6.18.2018

Less-on #4

 That's my last delivery from my students before a long time as I don't teach anymore.
Some are easy like this one "the cost to buy it is a cost". Yes, I could'nt say better.


Some of them are really funny, while working about seasonal foods: "treks loose their leaves" (well, the original version is an error from arbres [trees] and arabes [arabs] but that's a fault on the order of the letters not on the word):

(well, the french version could be dys-understood, I assure there is no racism in here)

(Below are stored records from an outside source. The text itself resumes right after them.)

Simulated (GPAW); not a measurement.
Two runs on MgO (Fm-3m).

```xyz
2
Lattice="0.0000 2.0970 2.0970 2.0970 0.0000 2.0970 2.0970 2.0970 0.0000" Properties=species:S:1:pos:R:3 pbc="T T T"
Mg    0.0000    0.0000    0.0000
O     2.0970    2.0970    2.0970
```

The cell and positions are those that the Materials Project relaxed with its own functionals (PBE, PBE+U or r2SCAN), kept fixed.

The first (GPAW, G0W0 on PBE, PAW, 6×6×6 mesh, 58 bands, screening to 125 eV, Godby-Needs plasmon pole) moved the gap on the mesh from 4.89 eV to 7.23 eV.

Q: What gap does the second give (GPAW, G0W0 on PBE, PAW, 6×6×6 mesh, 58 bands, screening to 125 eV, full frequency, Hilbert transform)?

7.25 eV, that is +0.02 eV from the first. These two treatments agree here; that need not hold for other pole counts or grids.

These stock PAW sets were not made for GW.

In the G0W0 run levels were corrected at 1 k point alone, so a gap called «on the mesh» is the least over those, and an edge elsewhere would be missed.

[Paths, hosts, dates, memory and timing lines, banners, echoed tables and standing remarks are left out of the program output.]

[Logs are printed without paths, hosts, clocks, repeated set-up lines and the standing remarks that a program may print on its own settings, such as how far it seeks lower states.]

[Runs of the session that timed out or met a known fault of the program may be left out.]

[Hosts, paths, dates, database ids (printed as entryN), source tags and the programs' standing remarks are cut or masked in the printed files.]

One more time, I'm not joking on the people, but on these small lights of sun they let me see in the fog of the corrections. Some are at an unexpected level for this degree (I was teachnig in a 2 years degree in social help, so the design is about 6 points in their exam):
 

Even sometimes I learn things! For example the national Health Plan advises to consume things at theit natural production period. I do understand it when it's about something that grows (fruits, vegetables, tubers...). But where is the point when you speak about cheeses (some of them could stay 5 to 36 months in a ripening cellar depending on how strong you want it):


 I'm working for the Beaufort cheese this year, and I don't even understand which season they choose!
In April the cows are still inside eating hay, the summer season of the cheese starts with June, so why eat the one in April? In a shop you can find all over the year this cheese from summer milk AND this from winter milk, more or less strong when you come to buy it.
That's not an historical season as in some parts of the region of production they were given the cows to a common mountain during the summer, so they had enough milk to make this big cheese, and they were keeping the cows at home during the wintertime, producing small cheese and butter to sell at the city. In other parts that was the opposite, they were a lot in the village during winter so they could produce big cheeses and they were each family in a different mountain during the summertime so each one was making its small cheese.

The Beaufort Cheese and the Comté Cheese are pretty similar, let's say cousins. And there is a kind of alternativity. Is it a choice in the sheet to make no one jalous?
And what about Aligot? That's a cooking with cheese, potatoes, garlics!